Over the Edge with Martin Kotler

Stanford White tabernacle-style frame

This Stanford White tabernacle-style frame was designed specifically for Abbott Thayer's Angel.

December 1, 2009

A picture may be worth a thousand words, but doesn't the frame have an equally interesting story to tell? Martin Kotler, frames conservator at American Art, led an enthusiastic group through Frames 101 the other day in the Renwick Gallery's Grand Salon. Looking at art in museums, we sometimes (or at least I do) overlook the frame. Now, after Kotler's talk, I may be wondering, "What was the painting inside that elaborate Stanford White frame?"

Stanford White seems to take pride of place in the pantheon of American frame designers. He was known chiefly as a partner in the fabled late nineteenth-century architectural firm of McKim, Mead, and White, known for its Beaux-Arts architecture. White also designed picture frames, examples of which are at the Renwick and American Art. Based on Renaissance motifs and classical ornamentation such as Greek wave design, chevrons, twisted rope, and ribbons, they seem to have been a perfect match for the Gilded Age. Interestingly, at the time of White's murder in 1906 (a scandal for another blog post!), he owed $825,000—a huge sum, then or now. "Most likely some of that money was owed his framers," Kotler told us, adding that although White designed the frames, others were hired to execute the design.

Kotler spoke about another framer, a contemporary of White, Gregory Kirchner, in near-reverential tones. He compared his few, but exquisite works to the paintings of Vermeer. "We have six. There are nine known, all hand carved, and all mind blowers." Kirchner's Renaissance Revival frames can be found on Albert Pinkham Ryder's Jonah and Pastoral Study at American Art.

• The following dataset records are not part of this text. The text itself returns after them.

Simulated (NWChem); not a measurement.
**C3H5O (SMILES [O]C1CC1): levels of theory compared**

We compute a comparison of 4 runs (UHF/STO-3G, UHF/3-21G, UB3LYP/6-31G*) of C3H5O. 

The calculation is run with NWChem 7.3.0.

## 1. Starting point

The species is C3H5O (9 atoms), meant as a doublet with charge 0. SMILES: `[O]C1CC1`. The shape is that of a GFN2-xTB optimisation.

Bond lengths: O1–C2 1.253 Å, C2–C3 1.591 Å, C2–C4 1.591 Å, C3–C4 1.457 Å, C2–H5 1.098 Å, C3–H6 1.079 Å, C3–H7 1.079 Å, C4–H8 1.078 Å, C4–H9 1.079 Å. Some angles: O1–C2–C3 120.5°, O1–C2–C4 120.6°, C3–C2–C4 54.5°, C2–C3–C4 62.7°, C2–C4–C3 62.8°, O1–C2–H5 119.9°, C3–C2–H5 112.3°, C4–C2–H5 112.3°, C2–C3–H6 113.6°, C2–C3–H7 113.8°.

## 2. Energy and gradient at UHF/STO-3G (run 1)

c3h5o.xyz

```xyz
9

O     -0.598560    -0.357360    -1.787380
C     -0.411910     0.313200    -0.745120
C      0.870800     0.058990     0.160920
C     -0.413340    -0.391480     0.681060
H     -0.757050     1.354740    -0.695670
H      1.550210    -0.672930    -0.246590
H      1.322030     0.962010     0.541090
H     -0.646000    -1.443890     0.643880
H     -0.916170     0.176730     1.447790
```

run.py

Looking around the Renwick's Grand Salon, we can see that when artists moved into the twentieth century, the frames reflected the artwork as well as the times. The painter Romaine Brooks, for example, wanted a "modernist frame" for Ida Rubinstein and found it in a steely-looking metal leaf over oak. Further into the century (and out of the Renwick's Grand Salon, I'm afraid), with the advent of abstract expressionism, the artists often left their works unframed or framed simply with lattice.

To better understand the vast resources of American Art, Kotler is beginning the museum's first survey of frames in its collection. It should prove to reveal an important part of the story of painting in this country.